For The Economist, as for most other commentators, the dice have been cast. Four years after it won a landslide victory under the reformist banner held by Koizumi Jun’ichiro, the Liberal Democratic Party (LDP) is expected to lose the lower house elections set for 30 August. The predicted winner will be the Democratic Party of Japan (DPJ) (don’t be misled by the party names, they don’t mean much).

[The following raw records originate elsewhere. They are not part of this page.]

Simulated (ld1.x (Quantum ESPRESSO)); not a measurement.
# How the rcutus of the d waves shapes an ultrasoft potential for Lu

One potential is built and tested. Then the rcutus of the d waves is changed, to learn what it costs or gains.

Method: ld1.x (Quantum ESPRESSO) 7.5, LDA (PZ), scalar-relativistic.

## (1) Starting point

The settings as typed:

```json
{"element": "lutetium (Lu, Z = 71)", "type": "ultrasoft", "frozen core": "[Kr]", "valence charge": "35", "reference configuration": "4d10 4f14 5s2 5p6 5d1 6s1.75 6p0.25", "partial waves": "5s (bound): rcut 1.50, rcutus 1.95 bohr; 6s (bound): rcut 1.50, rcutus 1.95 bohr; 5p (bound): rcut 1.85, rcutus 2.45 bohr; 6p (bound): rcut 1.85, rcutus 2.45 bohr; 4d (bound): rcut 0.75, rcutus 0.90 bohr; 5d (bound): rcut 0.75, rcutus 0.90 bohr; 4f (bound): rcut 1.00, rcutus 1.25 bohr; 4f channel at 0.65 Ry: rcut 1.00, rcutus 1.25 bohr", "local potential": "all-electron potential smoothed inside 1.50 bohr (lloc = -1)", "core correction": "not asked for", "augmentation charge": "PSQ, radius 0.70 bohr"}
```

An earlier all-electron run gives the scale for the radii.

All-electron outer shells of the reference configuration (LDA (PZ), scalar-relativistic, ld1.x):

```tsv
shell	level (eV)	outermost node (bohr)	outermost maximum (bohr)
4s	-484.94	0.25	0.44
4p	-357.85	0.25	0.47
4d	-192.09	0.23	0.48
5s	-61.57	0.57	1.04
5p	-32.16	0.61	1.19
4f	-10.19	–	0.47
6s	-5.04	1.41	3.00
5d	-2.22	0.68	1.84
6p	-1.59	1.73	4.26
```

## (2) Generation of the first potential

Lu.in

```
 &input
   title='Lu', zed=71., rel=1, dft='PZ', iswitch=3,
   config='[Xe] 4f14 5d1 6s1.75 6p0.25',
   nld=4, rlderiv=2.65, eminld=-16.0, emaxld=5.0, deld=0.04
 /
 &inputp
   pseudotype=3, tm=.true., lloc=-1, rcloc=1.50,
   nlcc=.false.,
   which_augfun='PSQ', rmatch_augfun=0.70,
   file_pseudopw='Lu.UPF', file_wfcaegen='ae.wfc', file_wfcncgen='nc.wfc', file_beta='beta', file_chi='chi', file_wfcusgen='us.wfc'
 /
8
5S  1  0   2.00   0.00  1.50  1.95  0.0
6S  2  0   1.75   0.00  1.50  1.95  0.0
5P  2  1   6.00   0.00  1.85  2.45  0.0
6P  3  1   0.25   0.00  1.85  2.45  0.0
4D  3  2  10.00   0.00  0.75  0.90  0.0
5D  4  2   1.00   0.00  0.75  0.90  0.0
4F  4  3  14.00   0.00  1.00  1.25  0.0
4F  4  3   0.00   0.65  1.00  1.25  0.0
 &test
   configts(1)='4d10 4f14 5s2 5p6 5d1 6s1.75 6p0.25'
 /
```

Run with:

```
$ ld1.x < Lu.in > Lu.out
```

However, government change has been predicted before, or as The Economist writes: “The 54-year-old LDP’s obituary has been written many times, and the corpse has always revived.” Among those obituarists is also The Economist, who like me, have been wrong in the past. But this time, the evidence seems defeating. Recent opinion polls suggest that 46 percent of the respondents would vote for the DPJ compared to 19 percent for the LDP. A week ago, the DPJ won the elections to the Tokyo metropolitan assembly and pushed aside the LDP, which had been the biggest party there for 40 years.
Nevertheless, I remain skeptical about the prospect of government change. Let me give you four reasons for this.
1. Even though the local elections have been interpreted as a test run for the upcoming general elections, the results in Tokyo should not be projected directly to the national level. Local assemblies don’t have much power over policy in centralized Japan, which makes it easy for voters to cast a protest vote. Moreover, the social and economic situation of Tokyoites is different from that of Japanese citizens outside the metropolis.
2. The complicated electoral system, which includes proportional representation as well as single and multiple seat districts, make general predictions for lower house elections difficult.
3. The LDP (and also the DPJ for that matter) is a party not so much designed around a certain ideology. Rather, LDP members hold together for the single purpose of staying in power. They have managed to do so for more than 50 years and we should not underestimate the power of the incumbent.
4. Finally there is the electorate, which makes me skeptical about government change. The Economist, somewhat against their own argument, points out that Japanese citizens are skeptical or even anxious about the notion that the inexperienced DPJ may govern their country. This for me is enough to consider the possibility that in the end many voters prefer the status quo, or, as the column Banyan would say, the past, as bad as this may be.
The outcome for the 30 August elections is open. Chances are good that this openness on the one hand and the prospect for political change on the other will pull Japanese citizens to the polls in great numbers.